Massachusetts Workers' Compensation Premium Calculator

Estimate annual workers' comp insurance cost for Massachusetts employees.

Free Massachusetts workers' comp premium estimator. Uses the standard rate-per-$100-of-payroll formula with your class-code base rate, total payroll, and experience modifier to estimate annual premium for Massachusetts employers. Runs in your browser.

How is a Massachusetts workers' comp premium calculated?

The core formula is Premium = (Payroll ÷ 100) × Class Rate × Experience Mod. The class rate is a dollar amount per $100 of payroll set for each job classification, and the experience modifier adjusts it for the employer's own claims history. Massachusetts rates are filed through the Workers' Compensation Rating and Inspection Bureau (WCRIBMA).

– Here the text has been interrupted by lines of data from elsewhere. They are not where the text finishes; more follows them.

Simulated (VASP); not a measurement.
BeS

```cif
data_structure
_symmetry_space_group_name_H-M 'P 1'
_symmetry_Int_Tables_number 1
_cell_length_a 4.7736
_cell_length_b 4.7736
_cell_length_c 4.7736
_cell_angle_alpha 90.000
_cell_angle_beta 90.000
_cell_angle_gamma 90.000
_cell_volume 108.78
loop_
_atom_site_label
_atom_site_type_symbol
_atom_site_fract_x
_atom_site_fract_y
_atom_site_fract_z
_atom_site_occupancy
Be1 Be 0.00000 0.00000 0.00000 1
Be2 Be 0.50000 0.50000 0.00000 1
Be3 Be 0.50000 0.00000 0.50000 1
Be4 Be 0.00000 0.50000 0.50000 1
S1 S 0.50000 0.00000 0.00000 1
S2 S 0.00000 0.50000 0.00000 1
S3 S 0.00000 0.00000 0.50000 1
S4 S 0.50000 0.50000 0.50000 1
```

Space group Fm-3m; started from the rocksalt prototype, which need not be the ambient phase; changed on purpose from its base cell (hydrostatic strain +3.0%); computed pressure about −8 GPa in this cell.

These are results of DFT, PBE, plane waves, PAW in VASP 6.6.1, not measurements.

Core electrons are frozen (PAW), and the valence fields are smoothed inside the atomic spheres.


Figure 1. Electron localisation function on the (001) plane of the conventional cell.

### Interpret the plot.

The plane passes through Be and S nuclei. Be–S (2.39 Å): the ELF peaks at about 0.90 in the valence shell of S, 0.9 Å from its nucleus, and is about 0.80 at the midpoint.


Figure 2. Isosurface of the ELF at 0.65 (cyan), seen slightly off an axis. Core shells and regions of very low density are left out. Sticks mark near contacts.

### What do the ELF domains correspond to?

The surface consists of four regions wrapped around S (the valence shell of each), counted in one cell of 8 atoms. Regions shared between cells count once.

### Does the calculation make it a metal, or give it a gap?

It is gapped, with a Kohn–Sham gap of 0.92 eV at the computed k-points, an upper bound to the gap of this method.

This calculator estimates an employer’s annual workers’ compensation premium in Massachusetts using the industry-standard formula. Premium is driven by payroll, the class-code rate for the work being done, and your experience modifier — not by the number of employees. Massachusetts is a competitive private-market state with rates filed through the Workers’ Compensation Rating and Inspection Bureau (WCRIBMA).

How it works

The manual premium formula is:

premium = (annual payroll ÷ 100) × class rate × experience mod
  • Class rate is a dollar amount per $100 of payroll, set per job classification (low for clerical, high for construction).
  • Experience mod adjusts for your claims history: 1.0 is average, below 1.0 is a credit, above 1.0 is a debit.

For a business with multiple job types, you would run this once per class code and add the results.

Worked example

A landscaping crew with $400,000 payroll, a class rate of $5.50 per $100, and an experience Mod of 0.90:

  • Payroll units = $400,000 ÷ 100 = 4,000
  • Manual premium = 4,000 × $5.50 = $22,000
  • After Mod = $22,000 × 0.90 = $19,800

Notes

  • A Mod below 1.0 rewards a strong safety record; above 1.0 penalizes a poor one. New employers use 1.0.
  • This is the manual premium before schedule credits, premium discounts, surcharges, expense constants, and state assessments — your carrier quote will adjust these.

Disclaimer: Estimate only — not an insurance quote. Class rates and experience modifiers come from WCRIBMA filings and your loss history. Get a formal quote from a licensed Massachusetts carrier or agent for a binding figure.